South Africa’s economy to grow by 1.3% in 2017 on improved outlook, finance minister says

South Africa’s economy to grow marginally in 2017 on improved outlook, but debt concerns persist.


South African finance minister Pravin Gordhan has forecasted that the country’s economy will grow by 1.3% in 2017, the minister told parliamentarians during his annual budget speech on Wednesday. This is an upgrade on the 0.5% growth seen in 2016.

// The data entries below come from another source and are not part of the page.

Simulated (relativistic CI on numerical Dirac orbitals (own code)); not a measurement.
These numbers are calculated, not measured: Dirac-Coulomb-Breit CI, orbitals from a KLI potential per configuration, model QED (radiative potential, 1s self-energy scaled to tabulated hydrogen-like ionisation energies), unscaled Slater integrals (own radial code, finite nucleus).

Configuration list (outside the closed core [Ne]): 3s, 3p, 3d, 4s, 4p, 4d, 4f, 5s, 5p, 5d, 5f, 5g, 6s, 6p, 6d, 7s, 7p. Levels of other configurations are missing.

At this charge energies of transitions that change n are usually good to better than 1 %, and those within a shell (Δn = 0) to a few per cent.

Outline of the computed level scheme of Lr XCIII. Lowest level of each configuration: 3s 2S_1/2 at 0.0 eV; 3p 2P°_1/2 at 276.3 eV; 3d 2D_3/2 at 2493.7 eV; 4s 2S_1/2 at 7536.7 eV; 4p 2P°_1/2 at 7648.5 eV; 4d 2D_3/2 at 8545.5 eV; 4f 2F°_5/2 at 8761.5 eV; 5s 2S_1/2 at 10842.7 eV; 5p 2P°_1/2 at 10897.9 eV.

The slight improvement this year has been attributed to a strengthening of commodity prices, improved exchange rate environment, drought conditions abating in most of the country, and fewer disruptive industrial disputes. The finance minister also projected that electricity supply will be more reliable this year, in contrast to frequent power cuts the country has experienced over the last two years due to load shedding.

However, Gordhan warned that the growth figures were too low and inadequate. “The projected rate of growth is not sufficient enough to reduce unemployment or impact significantly on poverty and inequality,” he said. “It falls well short of our National Development Plan (NDP) targets.”

The NDP aims to eliminate poverty and reduce inequality in South Africa by 2030. The rand rallied slightly against the US dollar, reaching $1=R13.05 during his speech, but eventually settled at $1= R13.0979.

Reflecting on previous year, the finance minister said that the services sector was the main driver for growth, contributing to the creation of 120,000 new jobs, while manufacturing output was supported by buoyant sales in petrochemicals, food and beverages, and motor vehicles.

However, the mining sector continued to underperform because of low commodity prices. This resulted in the sector shedding more than 32,000 jobs in 2016, according to Stats SA.

“Weak business confidence and low levels of profitability weighed on investment across all sectors,” Gordhan said. In effort to boost investment in the short-term, the government will need to implement mining and land redistribution policies; switch television stations from analogue to digital, which will free up spectrum for broadband services; improve the investment environment in the country; ensure the workforce has the necessary skills sets; strengthen regional ties and trade links; and safeguard the country’s credit rating. The treasury has set aside around R44bn ($33.6bn) achieve the targets.

Burgeoning debt

The effects of a difficult 2016 for the country’s economy would still be felt this year, according to Gordhan, who revealed that debt stood at R2.2tn ($1.7tn). The finance minister warned that he expected South Africa to have a budget deficit of R149bn ($11.4bn), or 3.1% of GDP, in 2017.

To tackle the country’s debt, the treasury will raise the income-tax rate for those earning more than R1.5m ($114,411) a year to 45%, from 41%, while cutting public expenditure by R26bn ($2bn) over the next two years. The tax increase is expected to raise R28bn ($2.1bn) in revenues, according to Gordhan.

“Raising taxes when the economy is struggling is undesirable but unavoidable given the current fiscal circumstances,” he said. “Government is acutely aware of the difficult economic conditions facing the majority of South Africans, but deferring tax increases by accumulating more public debt would ultimately impose a greater burden on citizens.”